The catalytic cracking metal pollution-resistant catalyst provided by the present invention may also have a good vanadium pollution-resistant effect. After being mixed with a cracking catalyst containing a Y-type molecular sieve, it can be used for a heavy oil conversion under the condition of vanadium and a higher content of the nickel pollution. Compared with the blank sample (without a metal pollution-resistant catalyst), it can have a lower ratio of hydrogen to methane, a lower yield of dry gas and/or a lower yield of coke and/or a lower yield of hydrogen. In a preferred case, it can have a good conversion activity and higher yields of gasoline and the liquefied petroleum gas. Compared with the catalytic cracking catalyst containing the existing metal pollution-resistant catalyst, it can have a significantly lower ratio of hydrogen to methane, and can have a higher conversion activity, as well as a good selectivity.

DESCRIPTION OF THE DRAWINGS

FIG. 1 is a hydroxyl infrared spectrogram of 3600-3900 cm⁻¹ of the metal-resistant catalyst prepared in Example 1 after being dried and calcined at 550° C./3 h; as shown in the figure, there is a clear bimodal distribution at the wave numbers of 3670 cm⁻¹ and 3730 cm⁻¹.

FIG. 2 is a hydroxyl infrared spectrogram of Comparative Example 4.

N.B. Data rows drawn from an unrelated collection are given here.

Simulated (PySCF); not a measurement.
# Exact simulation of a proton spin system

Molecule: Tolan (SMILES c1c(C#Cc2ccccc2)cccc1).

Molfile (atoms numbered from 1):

FIG. 3 is an XRD spectrogram of Example 5, wherein there are clear peaks at 19°, 31.5°, 37°, 45.3°, 56°, 590 and 65.7°.

SPECIFIC EMBODIMENTS

The following examples will further illustrate the present invention, but will not limit the present invention accordingly.

The raw materials used in the following examples are as follows:

Pseudo-boehmite is a product of Shandong Aluminum Co., Ltd. with a solid content of 67.0% by weight, an acid solubility of 98%, a pore volume of approximately 0.35 ml/g, a specific surface area of 248 m²/g, an average pore diameter of 3 nm, and an impurity SiO₂ content of 2.1%.

Non-acid-soluble alumina is from Qilu Branch of Sinopec Catalyst Co., Ltd., with an acid solubility of 12%, a pore volume of 0.37 ml/g, a specific surface area of 315 m²/g, an average pore diameter of 6 nm, an average particle size of 8.2 μm.

Alumina sol is a product of Qilu Branch of Sinopec Catalyst Co., Ltd., with an Al₂O₃ content of 21.5% by weight. It is in a colloidal state with a colloidal solubility of 100%.

Manganese chloride is a commercial product of industrial manganese chloride tetrahydrate.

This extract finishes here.